Browns' Jamal Lewis Admits This Is Probably His Last Season
Maybe he’s accomplished everything he can in his career. Maybe it’s the wear and tear on his body. Maybe it’s just the losing.
It’s quite possibly none of those things, it could be each of those reasons. Either way, Jamal Lewis has apparently had enough.
The Browns’ 30-year old running back told the Cleveland Plain Dealer he will “probably” retire at season’s end.
He has yet to record a rushing touchdown and the team has not had a running back get into the endzone since late November of last season against Buffalo. On the season, Lewis has carried the ball 98 times for 349 yards (3.6 yards per carry).
With his 69 yards on the ground yesterday, Lewis moved into 21st place on the all-time rushing list with 10,456 yards. He passed both Eddie George and Tiki Barber.
Backup Jerome Harrison has shown that he is capable of filling in on a limited basis, but it is unknown if he could keep it up for an entire season. Rookie James Davis is currently on injured reserve with a shoulder injury. Both will more than likely remain on next season’s roster, but the Browns could look to draft a running back early or acquire one in free agency.
It would be a great story if Clemson running back C.J. Spiller was reunited with the other half of the Tigers’ great running back tandem of two seasons ago.

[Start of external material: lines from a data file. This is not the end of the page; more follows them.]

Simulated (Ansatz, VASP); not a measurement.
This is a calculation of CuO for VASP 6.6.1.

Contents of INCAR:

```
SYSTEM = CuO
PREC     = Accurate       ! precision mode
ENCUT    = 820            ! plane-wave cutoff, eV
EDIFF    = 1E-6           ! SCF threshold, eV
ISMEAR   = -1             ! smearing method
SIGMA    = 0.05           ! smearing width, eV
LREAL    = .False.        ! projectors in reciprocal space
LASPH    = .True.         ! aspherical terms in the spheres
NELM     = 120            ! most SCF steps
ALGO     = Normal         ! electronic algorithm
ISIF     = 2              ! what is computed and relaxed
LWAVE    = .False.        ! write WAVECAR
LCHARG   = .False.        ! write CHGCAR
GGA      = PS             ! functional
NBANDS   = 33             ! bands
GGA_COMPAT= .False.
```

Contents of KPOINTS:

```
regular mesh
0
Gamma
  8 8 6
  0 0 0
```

Lewis has definitely lost a step and hasn’t shown the burst that he displayed two seasons ago. Former Browns general manager Phil Savage signed Lewis to a one-year contract and he ran for 1,304 yards and nine touchdowns.
The team then rewarded Lewis with a new three-year deal.
After his rookie season where he carried the Ravens’ offense to the franchise’s first and only Super Bowl title, Lewis made the postseason only twice, playing in one after he was placed on injured reserve during the Ravens 2001 training camp.
As all Browns fans know, Lewis set a then single-game record with 295 yards rushing in one game back in 2003. A fourth of his yards that season came against the Browns (500).
As much as Lewis can attribute his decision to retire due to the Browns’ losing, they did help revitalize his career as a feature back when the rest of the league believed his best days were behind him.